I took Tom and Huck up to The City today, as they have this week off from school. I asked them what they wanted to do. They elected to go to a local tourist trap, Pier 39, a place I have not been in years.
It is, perhaps, not a well-known fact that those of us who have lived in the Bay Area since birth only rarely visit places like Alcatraz, Pier 39, Fisherman’s Wharf, and the Golden Gate Bridge. We do those things only when out-of-state friends are visiting, and then we say silly things like, “I’ve always wanted to ride the cable cars, but for some reason — even though I’ve lived here for over 30 years — I’ve never done it! I’m glad you’re visiting so I had the chance to try it.”
Our out-of-state guests usually stare incredulously, and say equally silly things, like, “If I lived here, I’d ride the charming cable cars every day.” (Well, no, you wouldn’t, because you wouldn’t want to wait in the one-hour-plus lines of tourists to get your ten minute ride.) Mostly, those of us who have lived here all our lives go to The City to dine in style. The landmarks are beautiful, but they are second to the excellent restaurants. The food is so good that the excellent weather and the spectacular views are mere gravy.
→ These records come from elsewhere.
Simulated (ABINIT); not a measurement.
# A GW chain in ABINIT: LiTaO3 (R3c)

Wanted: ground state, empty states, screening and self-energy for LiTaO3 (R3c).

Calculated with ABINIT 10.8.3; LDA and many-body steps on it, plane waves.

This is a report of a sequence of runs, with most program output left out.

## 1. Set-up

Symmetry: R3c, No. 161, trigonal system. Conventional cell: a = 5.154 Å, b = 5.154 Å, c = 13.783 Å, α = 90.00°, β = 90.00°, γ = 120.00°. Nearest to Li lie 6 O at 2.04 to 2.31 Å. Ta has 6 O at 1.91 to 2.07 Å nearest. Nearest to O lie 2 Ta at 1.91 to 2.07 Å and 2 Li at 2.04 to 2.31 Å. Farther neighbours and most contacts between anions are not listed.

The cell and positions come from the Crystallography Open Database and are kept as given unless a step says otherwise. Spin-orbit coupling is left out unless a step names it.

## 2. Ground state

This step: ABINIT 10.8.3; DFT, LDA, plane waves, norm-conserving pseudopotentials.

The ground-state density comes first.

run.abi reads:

Today my provincial view changed.
Today was the ultimate tourist-in-San-Francisco day.
Today was — dare I say it — fun.
We started at Aquarium of the Bay at Pier 39, a small aquarium with two 300-foot-long glass tunnels out into Bay waters so we could see the native fish up close. It was amazing to be surrounded by water on all sides. Later, we even got to touch a bat ray, a leopard shark, and a star fish. Not a bad start to a day I had worried would be spent wandering through shops with “Escaped Alcatraz Inmate” t-shirts for sale.
After our aquarium tour, I decided to take Huck and Tom on a guided Bay cruise — Alcatraz, Angel Island, Sausalito, and the Golden Gate Bridge. Since they have only seen The City from within, I wanted them to see it from the water, with the panoramic City skyline as a backdrop. I wanted them to see the San Francisco that visitors see when they first arrive, the city that my Nana and the late newspaper columnist Herb Caen used to refer to as, “The City that Knows How”.
This was a good plan. Except that it was about 20 degrees cooler out on the water, and windy. And then there was the typical fog, which obscured the usually bright towers of the Golden Gate Bridge. It is another little known fact that if it is 70 and sunny on the Peninsula, where I live, it will be 55 and windy in The City. Dress accordlingly. We had fun, but we were freezing, and so happy when we passed Alcatraz because it meant we were almost back at the pier, where we could warm up.
After our cruise, we stopped for lunch and had hot clam chowder in a sourdough bread bowl, something we almost never make at home. Tom and Huck loved it. I confess I did as well.
We strolled the tacky shops of Pier 39, buying Ghirardelli chocolate (even though we can get it at the grocery store at home) and flattening souvenir pennies. We briefly considered heading down the wharf to the Ripley’s Believe it or Not Museum and the Wax Museum, but decided against it.
Before we left, we stopped to watch a street performer. He surprised all three of us by selecting Tom to be his assistant. He did the following:
1) Ate fire and let Tom hold the torch.
2) Hammered a four inch steel nail up his nose and then pulled it out of his nose with pliers and tosssed it over his shoulder into a wine glass Tom was holding.
3) Walked barefoot on eight feet of broken glass while carrying Tom on his back. (Tom, at almost ten years old, is over five feet tall and weighs 90 pounds.)
Now, this is more like the quirky San Francisco we Bay Area natives know and love.
Tom and Huck loved today.
They were in heaven.
They saw the mythic San Francisco skyline — the Trans-America Pyramid, Coit Tower, the Presidio, the Golden Gate Bridge — through a shroud of equally mythic fog from a boat bobbing in the Bay.
They touched sharks.
They watched a man eat fire, hammer metal into his skull, and walk barefoot on broken glass while one of them got to assist in these endeavors.
Only in San Francisco.
P.S. I forgot to take my camera with me today, so the snapshots will have to remain in my memory. And I think they will for a good long time. Who can forget a man pulling a four-inch nail out of his nose with a pair of pliers?